Source | LinkedIn | Ryan Holmes | CEO at Hootsuite
If you’ve worked in the corporate world, you know free t-shirts are a dime a dozen. At conferences and trade shows, you’re usually lucky if you can give them away. Same goes for scarves, buttons, USB drives, pens, notepads, mouse pads, iPhone cases and the endless array of cheesy swag circulated by most companies. I’m willing to bet most of this stuff ends up discarded before it’s ever used.
This shouldn’t really come as a surprise. Most company shirts, for example, are an afterthought. The materials are cheap. The colors clash. There’s always a big, garish logo wrapped across the sleeve or pocket. And they’re either way too small or way too big. It’s no wonder so much swag goes direct from trade show to goodwill bin.
But there’s a deeper missed opportunity here. Everything you produce is, like it or not, an expression of your company’s values. A free shirt might seem insignificant, but consumers and employees alike are judging it and, by extension, your business. Leveraged wisely, something as simple as swag can represent a real differentiator and way to build loyalty. All too often, however, that free t-shirt or ball cap is actually a liability — a cheap marketing ploy casting an ugly shadow over your otherwise solid product.

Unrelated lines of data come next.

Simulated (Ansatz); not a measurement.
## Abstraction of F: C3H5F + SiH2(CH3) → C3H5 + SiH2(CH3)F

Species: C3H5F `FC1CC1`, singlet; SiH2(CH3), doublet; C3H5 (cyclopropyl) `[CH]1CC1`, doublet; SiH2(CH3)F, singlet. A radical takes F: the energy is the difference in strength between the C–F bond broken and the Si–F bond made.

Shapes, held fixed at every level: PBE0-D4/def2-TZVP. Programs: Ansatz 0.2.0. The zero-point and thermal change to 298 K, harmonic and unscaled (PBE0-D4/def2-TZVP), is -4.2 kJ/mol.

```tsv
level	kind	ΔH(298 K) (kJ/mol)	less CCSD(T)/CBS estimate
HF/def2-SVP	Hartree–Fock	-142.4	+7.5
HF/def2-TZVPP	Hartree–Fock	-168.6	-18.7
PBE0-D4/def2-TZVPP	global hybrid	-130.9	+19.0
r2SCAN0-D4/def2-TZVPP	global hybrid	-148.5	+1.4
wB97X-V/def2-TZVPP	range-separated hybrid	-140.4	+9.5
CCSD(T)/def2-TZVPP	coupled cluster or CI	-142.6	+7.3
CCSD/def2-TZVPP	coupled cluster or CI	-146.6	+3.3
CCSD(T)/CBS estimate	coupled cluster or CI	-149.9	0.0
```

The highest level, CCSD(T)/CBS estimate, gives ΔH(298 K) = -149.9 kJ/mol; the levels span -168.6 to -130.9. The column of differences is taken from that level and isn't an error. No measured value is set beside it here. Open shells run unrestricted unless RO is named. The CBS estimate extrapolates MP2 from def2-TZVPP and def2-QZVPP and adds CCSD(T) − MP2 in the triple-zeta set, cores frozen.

That’s why it was such a big deal when my company recently updated our t-shirts. More than 10 years ago, when we were just starting out, I posed a challenge to our marketing team: create a shirt that you would wear even if you didn’t work here. The resulting design was super minimalist — no words, no aggressive branding. But we couldn’t order them fast enough. Employees were taking them home to family members. And customers were asking for more.